The small permanent community works to ensure their gentle touch upon the fragile land creates life and beauty, carefully collecting and storing water, slowly expanding the small patches of fruit trees and vegetables. Shamoun too is gentle with his art. Neither forcing the viewer to perceive meaning, nor imposing his own agenda upon the experience with imperative strokes, the works invite quiet contemplation.

Yet like the place from which they draw inspiration, a pleasantly simple exterior hides deeper significance.

Mar Musa is intended as an inter-religious place of fellowship and faith. Fra Paolo views it as a place to facilitate dialogue and a reminder that human souls everywhere need more than global capitalism to satisfy them.

“The making of everything into something that can be bought, he sighs, “has meant that even theories about God have become ‘mercantilized’: you sell a new theory and make money. People yearn for something else but do not always know where to find it.

Shamoun laments the apathy with which the outside world tends to view art. And when an artist does manage to achieve recognition, it is often only in accordance with the price his pieces draw at an auction. “It’s not about money or fame. It’s not important to be exhibited in the Centre Pompidou. I want my art to somehow make a difference, Shamoun says almost hopelessly.

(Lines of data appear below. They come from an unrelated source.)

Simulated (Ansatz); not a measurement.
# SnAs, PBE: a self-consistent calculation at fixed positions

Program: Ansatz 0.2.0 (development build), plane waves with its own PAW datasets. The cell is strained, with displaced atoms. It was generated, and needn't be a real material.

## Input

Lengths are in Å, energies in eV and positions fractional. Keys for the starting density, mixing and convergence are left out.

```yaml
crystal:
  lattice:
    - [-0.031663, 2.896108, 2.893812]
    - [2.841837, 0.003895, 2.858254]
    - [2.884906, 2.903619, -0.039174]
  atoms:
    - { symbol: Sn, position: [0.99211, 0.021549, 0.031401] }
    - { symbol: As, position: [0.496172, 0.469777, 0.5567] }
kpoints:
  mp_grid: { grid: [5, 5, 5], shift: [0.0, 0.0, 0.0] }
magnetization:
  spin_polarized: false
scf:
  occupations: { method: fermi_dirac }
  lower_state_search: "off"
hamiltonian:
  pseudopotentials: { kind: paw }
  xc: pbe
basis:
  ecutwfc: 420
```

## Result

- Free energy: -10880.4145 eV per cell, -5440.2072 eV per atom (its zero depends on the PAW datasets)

Regardless of the inter-religious conflict or commercialization of art in the outside world, Mar Musa offers peace for those who live there and those who can stay only a few minutes.

If you make the effort to visit, you may share a cup of tea with Fra Paolo, (you will recognize him and Mar Musa from the cover of the June 2009 National Geographic), or could have the chance to contemplate Shamoun’s pieces.